Famed interior designer Arthur Elrod ruled Palm Springs from 1953, when he opened his design firm, until his untimely death in a car crash in 1974.
Adele Cygelman, author of “Palm Springs Modern” (Rizzoli, 1999) and longtime shelter magazine editor and writer, will give a fascinating talk about Arthur Elrod and his influence on the Coachella Valley.
Elrod’s first commissions were the desert homes of Lucille Ball & Desi Arnaz and Hoagy Carmichael at Thunderbird Country Club. Those celebrity connections launched a hugely successful design practice that paralleled the rise of the desert’s distinctive modern architecture and the transition of Palm Springs from a village with informal dude ranches to a cosmopolitan resort with celebrated country clubs. He collaborated closely with architects William F. Cody, E. Stewart Williams, John Porter Clark, Hugh Kaptur and Howard Lapham, and his projects were published frequently in Architectural Digest, the Los Angeles Times Home magazine and Palm Springs Life.

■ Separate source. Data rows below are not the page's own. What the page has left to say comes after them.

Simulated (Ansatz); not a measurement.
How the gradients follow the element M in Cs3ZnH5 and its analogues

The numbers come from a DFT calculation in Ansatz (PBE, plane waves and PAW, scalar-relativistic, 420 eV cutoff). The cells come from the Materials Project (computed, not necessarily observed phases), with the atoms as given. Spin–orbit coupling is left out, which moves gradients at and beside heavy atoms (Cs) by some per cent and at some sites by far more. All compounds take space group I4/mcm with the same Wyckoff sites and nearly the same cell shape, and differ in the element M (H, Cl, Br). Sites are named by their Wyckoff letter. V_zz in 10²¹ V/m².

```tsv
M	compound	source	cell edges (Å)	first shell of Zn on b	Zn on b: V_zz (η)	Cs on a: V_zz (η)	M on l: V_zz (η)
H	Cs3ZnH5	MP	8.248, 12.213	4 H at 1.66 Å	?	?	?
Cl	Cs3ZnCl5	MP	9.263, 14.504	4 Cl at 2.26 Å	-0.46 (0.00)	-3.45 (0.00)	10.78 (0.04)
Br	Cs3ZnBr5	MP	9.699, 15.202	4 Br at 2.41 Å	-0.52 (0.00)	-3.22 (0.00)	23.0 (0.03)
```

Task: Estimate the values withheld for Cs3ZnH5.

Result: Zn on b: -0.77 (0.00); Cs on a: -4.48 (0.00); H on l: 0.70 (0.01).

But the crowning glory of Elrod’s career was the home he commissioned in 1968 from John Lautner. Set into a rocky ridge, Elrod’s house was a space-age marvel of concrete and glass, a house that has become iconic thanks to continued publication around the world and a memorable scene in “Diamonds Are Forever.”
Arthur Elrod’s name continues to make headlines mainly because of his house on Southridge. But his influential interior design has been eclipsed by the laser-like focus on Palm Springs architecture. It’s time to bring him out of the shadows.